When sci-fi meets reality: Adobe re-imagines AR from ‘Terminator 2’
The science-fiction film, Terminator 2: Judgment Day, has been credited for introducing ground-breaking visual effects in cinema. What’s perhaps more intriguing is that the film was released in 1991, when the computers used to make those effects are now less sophisticated than the iPhone in your pocket. So, what if the visual effects designers could re-imagine one of those computer-generated elements, using more powerful hardware and software that’s available today? To find out, Adobe tasked Territory Studio, a motion design and visual effects company, with remaking the augmented reality (AR) system used by the cyborgs in the film. The result is a highly polished, fictional graphical user interface that’s much more appropriate — and believable — for a Terminator from the future.
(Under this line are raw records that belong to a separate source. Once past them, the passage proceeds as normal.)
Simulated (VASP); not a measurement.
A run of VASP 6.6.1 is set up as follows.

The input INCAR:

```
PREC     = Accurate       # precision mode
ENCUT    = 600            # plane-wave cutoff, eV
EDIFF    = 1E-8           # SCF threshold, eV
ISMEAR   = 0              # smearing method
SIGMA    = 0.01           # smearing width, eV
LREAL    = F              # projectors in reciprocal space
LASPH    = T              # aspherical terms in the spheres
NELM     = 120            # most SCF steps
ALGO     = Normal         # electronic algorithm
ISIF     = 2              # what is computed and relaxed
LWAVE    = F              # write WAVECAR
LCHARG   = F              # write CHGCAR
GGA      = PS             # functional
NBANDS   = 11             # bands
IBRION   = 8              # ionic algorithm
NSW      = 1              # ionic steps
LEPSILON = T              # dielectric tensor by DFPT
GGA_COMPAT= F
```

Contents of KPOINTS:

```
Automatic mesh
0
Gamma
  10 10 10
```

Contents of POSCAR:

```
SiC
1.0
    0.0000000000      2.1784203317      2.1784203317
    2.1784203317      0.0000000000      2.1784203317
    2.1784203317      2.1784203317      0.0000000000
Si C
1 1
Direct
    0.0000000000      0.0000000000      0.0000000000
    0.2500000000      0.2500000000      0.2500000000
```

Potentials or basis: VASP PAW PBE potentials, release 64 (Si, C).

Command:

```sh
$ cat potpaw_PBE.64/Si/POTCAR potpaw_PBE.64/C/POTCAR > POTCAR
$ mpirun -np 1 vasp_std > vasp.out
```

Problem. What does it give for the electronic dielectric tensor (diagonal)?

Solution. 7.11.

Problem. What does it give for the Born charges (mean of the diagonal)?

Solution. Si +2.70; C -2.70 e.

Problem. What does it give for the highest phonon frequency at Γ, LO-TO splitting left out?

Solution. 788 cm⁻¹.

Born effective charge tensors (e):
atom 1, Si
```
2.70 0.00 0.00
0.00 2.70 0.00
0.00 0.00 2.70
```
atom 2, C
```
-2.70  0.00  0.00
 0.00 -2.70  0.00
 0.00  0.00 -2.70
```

The assignment seems relatively straightforward: redo the UX system from the scene where the T-800 Terminator, played by Arnold Schwarzenegger, scans a row of motorcycles to find the fastest ride for the chase. Adobe has been making software for creating these kinds of fictional computer systems for years, including After Effects, the program used to animate the computer screens in the original Jurassic Park. But to reimagine the iconic Terminator scene, the software giant asked Territory Studio to complete the task using only Adobe XD, one of the company’s newest programs. XD is designed for prototyping user experiences, from websites to apps, but with the Terminator project, Adobe wanted to test out the software’s capabilities for science-fiction storytelling.
The AR system from Terminator 2, and the reimagined version by Territory.
Territory Studio set out to keep the original integrity of the James Cameron production, including using the same background footage of the row of Harleys and a Plymouth sedan, while adding a modern take. With experience working on screen effects, from Blade Runner 2049 to Ready Player One, Territory Studio is no stranger to designing fictional computer systems. But Adobe XD was another story, and the design team had no experience with XD prior to the project.
Adobe XD uses tools designed to quickly create prototypes, including options to create repeating elements and style assets that can change a single repeated color or typeface across the design at once. With those shortcuts, Adobe suggests that XD left more space to imagine what an updated Terminator might see.
“A tool like Adobe XD allows a studio to iterate very quickly, to have access to a range of features for a more detailed and rich experience,” Talin Wadsworth, the lead designer for Adobe XD, told Digital Trends. “[Territory Studio] found it helped push this further, faster, using features like repeat grid, global color and style assets, and interactive prototyping, to create a dynamic experience…They were able to imagine more of what the operating system for the Terminator might be like.”
The resulting retake displays more information than the original imaginary system. Using multiple layers, the re-imagined UX helps to further the idea that the Terminator has many more capabilities than the average person, all for assessing information in real time.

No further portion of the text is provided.